Before she was one of the biggest movie stars in the world, Julia Roberts was apparently subject to on-set mistreatment by the late director Herb Ross. Ross, who died in 2001, directed Roberts in one of her earliest hits, the heartfelt 1989 drama “Steel Magnolias.” When the movie hit theaters, Roberts was just four months away from becoming a major celebrity thanks to the success of “Pretty Women.” But in a recent interview with Vulture, her “Steel Magnolias” costar says Roberts, then in her early 20s, was subject to tough treatment by Ross.
“Herb was very, very, very hard on Julia,” Sally Field told the outlet in February. “If you ever talk to Julia, she’ll tell you.” She continued: “We will all rally around Julia, because she was the baby. She was sort of the newcomer.” In the film, Roberts plays Shelby, the daughter to Field’s M’Lynn who suffers from diabetes. Field says that Roberts was “wonderful” to work with, but Ross “just picked on her. It was awful.”

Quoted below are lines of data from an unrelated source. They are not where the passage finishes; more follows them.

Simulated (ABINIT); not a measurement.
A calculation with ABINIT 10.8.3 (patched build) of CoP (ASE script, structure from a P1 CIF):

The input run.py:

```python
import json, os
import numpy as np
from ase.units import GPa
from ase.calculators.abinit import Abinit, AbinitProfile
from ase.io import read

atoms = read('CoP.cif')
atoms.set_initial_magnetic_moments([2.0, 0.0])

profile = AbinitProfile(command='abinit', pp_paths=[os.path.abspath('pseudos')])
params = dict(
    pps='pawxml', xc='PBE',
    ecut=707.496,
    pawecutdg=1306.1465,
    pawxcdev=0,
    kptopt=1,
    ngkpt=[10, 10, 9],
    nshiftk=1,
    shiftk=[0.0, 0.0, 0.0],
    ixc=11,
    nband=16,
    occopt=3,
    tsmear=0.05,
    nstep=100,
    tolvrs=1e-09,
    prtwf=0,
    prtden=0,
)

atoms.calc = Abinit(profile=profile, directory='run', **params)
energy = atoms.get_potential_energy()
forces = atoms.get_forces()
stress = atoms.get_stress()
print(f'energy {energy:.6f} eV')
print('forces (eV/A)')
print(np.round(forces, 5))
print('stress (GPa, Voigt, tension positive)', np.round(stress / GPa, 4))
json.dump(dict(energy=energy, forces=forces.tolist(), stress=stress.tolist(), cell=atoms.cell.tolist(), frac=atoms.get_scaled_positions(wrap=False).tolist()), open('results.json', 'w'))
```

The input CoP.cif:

Field is right: Roberts has actually talked about problems she had worked with Ross before, including in a section of the 2004 biography “Julia: Her Life,” by James Spada. “There was a time when he was picking on me so bad that Sally, God bless her, said, ‘If you don’t let up, I’m just going to go wait, because I can’t be around this,’ ” the star said. “‘It’s just too pointless and too mean.’” For Field’s part, she credits co-star Dolly Parton for standing up for Roberts. “We all came to her aid,” she told Vulture, “and I remember Dolly once just turned on him — always with humor, but usually the most vulgar humor you ever heard so that it was like, you just literally don’t have a leg to stand on.”
Although Field doesn’t get into details about the on-set problems, Spada’s biography claims that things didn’t get off to a good start when Ross made the future rom-com fixture act out the toughest scene in the film — her character’s diabetic seizure — on her first day of filming. The cast had apparently rehearsed before, but Roberts focused so hard on playing a dying woman in the moment that she depleted herself greatly, and ended up in tears. “She believed everything was truly happening to her,” fellow castmate Shirley MacLaine was quoted as saying in Spada’s book. “It wasn’t acting exactly. She went through real discomfort.”
Screenwriter Robert Harling, who based Roberts’ character on his own sister, described watching the upsetting scene as well. “She came as close to death as you can while you’re still alive,” he said, adding that he wanted to give the actress a hug and tell Ross, “‘Okay, stop it. Let’s not do this anymore.’” Sources cited in “Julia” also say that Ross berated Roberts on her performance throughout filming, including asking her if she was “going to go back to New York to study [acting].” Horrifyingly, MacLaine also said the director, who came from the dance world, wanted to have “a ballet master’s control over his new discoveries” and tried to restrict Roberts’ diet with a calorie limit. “He claimed he could detect the effects of an extra saltine cracker on an actress’ face.”
If Ross’ mistreatment of Roberts still feels like news today, it seems to be because the actress at one point took great pains to be publicly cordial towards her ex-boss in the press. She finally fired back at him in the December 1993 issue of “Premiere,” after Ross had said in an interview (four years after “Steel Magnolias” came out) that Roberts acted “bright and cheerful, in a general way, never understanding the subtext” of her character’s fear. He insulted Roberts’ intelligence and talent, and as she told “Premiere,” he also “made it sound like he was forced to hire [Roberts]” and “went out of his way to talk about the people he wanted over [her].”